This book by Alain Corbin is, like the previous ones, a jewel of erudition, scholarly digressions and humour. Above all, it forces you to decenter your gaze. His books talk about the winds (La Rafale et le Zéphyr, Fayard, 2021) as well as the sound of bells (Les Cloches de la Terre, Flammarion, 1994), La Fraîcheur de l’herbe (Fayard, 2018) or La Douceur de l’ombre (Fayard, 2013), drawing text after text a landscape and an imaginary sensibilities of which Le Miasme et la Jonquille (Aubier Montaigne, 1982), devoted to smell and perfumes, was the kick-off . He now signs, at a sustained pace, brief essays which are all ways of clearing the ground for future researchers.

Rest involves all aspects of life up to the cemetery, that “resting field”, as it was often called in the villages. Rest is also the choice to put oneself outside, withdrawn or even retired, detaching oneself from the vanities of the world in order to find peace of mind or to pray to prepare for death, like the Emperor Charles V ( 1500-1558), who, still at the height of his power, abdicated to retire to a monastery. But retirement can also be forced by disgrace and the ban on appearing at court.

A moment of truth

It is never easy to leave the temptations and the din of the world. “Nothing is so unbearable to man as to be in complete repose, without passions, without business, without diversion, without application”, already noted Pascal. “The best of all goods for man is rest, retirement, and a place which is his domain,” wrote La Bruyère, on the other hand. To read the moralists of the sixteenth and eighteenth centuries, the opposite of rest is not fatigue but restlessness. It is a moment of truth. “The moment of tumult and the moment of rest have this in common that each shows itself for what it is”, noted Diderot.

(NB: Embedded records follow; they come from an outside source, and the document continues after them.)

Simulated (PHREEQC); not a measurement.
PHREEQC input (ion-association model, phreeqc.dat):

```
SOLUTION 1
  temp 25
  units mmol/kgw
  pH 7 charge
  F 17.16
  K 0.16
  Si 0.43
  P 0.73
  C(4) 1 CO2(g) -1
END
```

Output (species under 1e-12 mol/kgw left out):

In the 19th century, rest changed in nature. It reaches the status of natural need that we detail and fragment. “It bundles together the notions of health, fatigue, well-being,” writes Alain Corbin. This is its peak, with, in the middle of the following century, paid holidays, the discovery of the coast, the “sea, sex and sun” from the 1960s. The today of rest is increasingly confused with the mass consumption and tourism. The historian notes that “leisure replaces rest. It occupies its time and invades its space”.